0001744724-18-000002.txt : 20180718
0001744724-18-000002.hdr.sgml : 20180718
20180718132927
ACCESSION NUMBER: 0001744724-18-000002
CONFORMED SUBMISSION TYPE: 3
PUBLIC DOCUMENT COUNT: 2
CONFORMED PERIOD OF REPORT: 20180709
FILED AS OF DATE: 20180718
DATE AS OF CHANGE: 20180718
REPORTING-OWNER:
OWNER DATA:
COMPANY CONFORMED NAME: Nealis Melanie M
CENTRAL INDEX KEY: 0001744724
FILING VALUES:
FORM TYPE: 3
SEC ACT: 1934 Act
SEC FILE NUMBER: 000-21835
FILM NUMBER: 18958130
MAIL ADDRESS:
STREET 1: 1500 WEST UNIVERSITY PARKWAY
CITY: SARASOTA
STATE: FL
ZIP: 33602
ISSUER:
COMPANY DATA:
COMPANY CONFORMED NAME: SUN HYDRAULICS CORP
CENTRAL INDEX KEY: 0001024795
STANDARD INDUSTRIAL CLASSIFICATION: MISCELLANEOUS FABRICATED METAL PRODUCTS [3490]
IRS NUMBER: 592754337
STATE OF INCORPORATION: FL
FISCAL YEAR END: 1227
BUSINESS ADDRESS:
STREET 1: 1500 WEST UNIVERSITY PKWY
CITY: SARASOTA
STATE: FL
ZIP: 34243
BUSINESS PHONE: 9413621200
MAIL ADDRESS:
STREET 1: 1500 WEST UNIVERSITY PKWY
CITY: SARASOTA
STATE: FL
ZIP: 34243
3
1
primary_doc.xml
PRIMARY DOCUMENT
X0206
3
2018-07-09
0
0001024795
SUN HYDRAULICS CORP
SNHY
0001744724
Nealis Melanie M
1500 WEST UNIVERSITY PARKWAY
SARASOTA
FL
34243
0
1
0
0
Chief Legal & Compliance Offic
COMMON STOCK
6000
D
Gregory C. Yadley, as Attorney-in-Fact for MELANIE M. NEALIS
2018-07-18
EX-24
2
nealispoa.txt
POWER OF ATTORNEY
POWER OF ATTORNEY FOR SECTION 16 FILINGS
The undersigned, Melanie M. Nealis, an individual, (the "Undersigned")

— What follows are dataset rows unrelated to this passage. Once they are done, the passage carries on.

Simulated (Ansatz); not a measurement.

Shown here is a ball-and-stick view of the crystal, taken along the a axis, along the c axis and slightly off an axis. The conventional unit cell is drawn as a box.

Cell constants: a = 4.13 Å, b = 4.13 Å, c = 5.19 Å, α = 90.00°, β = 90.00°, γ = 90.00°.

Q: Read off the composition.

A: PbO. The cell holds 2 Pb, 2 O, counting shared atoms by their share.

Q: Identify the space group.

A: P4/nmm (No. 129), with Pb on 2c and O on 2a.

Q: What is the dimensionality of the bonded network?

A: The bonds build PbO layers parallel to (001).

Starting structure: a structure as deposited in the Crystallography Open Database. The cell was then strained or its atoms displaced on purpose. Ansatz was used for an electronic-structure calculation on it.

does hereby make, constitute and appoint Gregory C. Yadley and Julio C.
Esquivel, and each of them acting individually, her true and lawful
attorneys for the purposes hereinafter set forth, effective as of this 19th
day of June, 2018.
References in this power of attorney to "attorney-in-fact" are to each of the
persons named above and to the person or persons substituted hereunder
pursuant to the power of substitution granted herein.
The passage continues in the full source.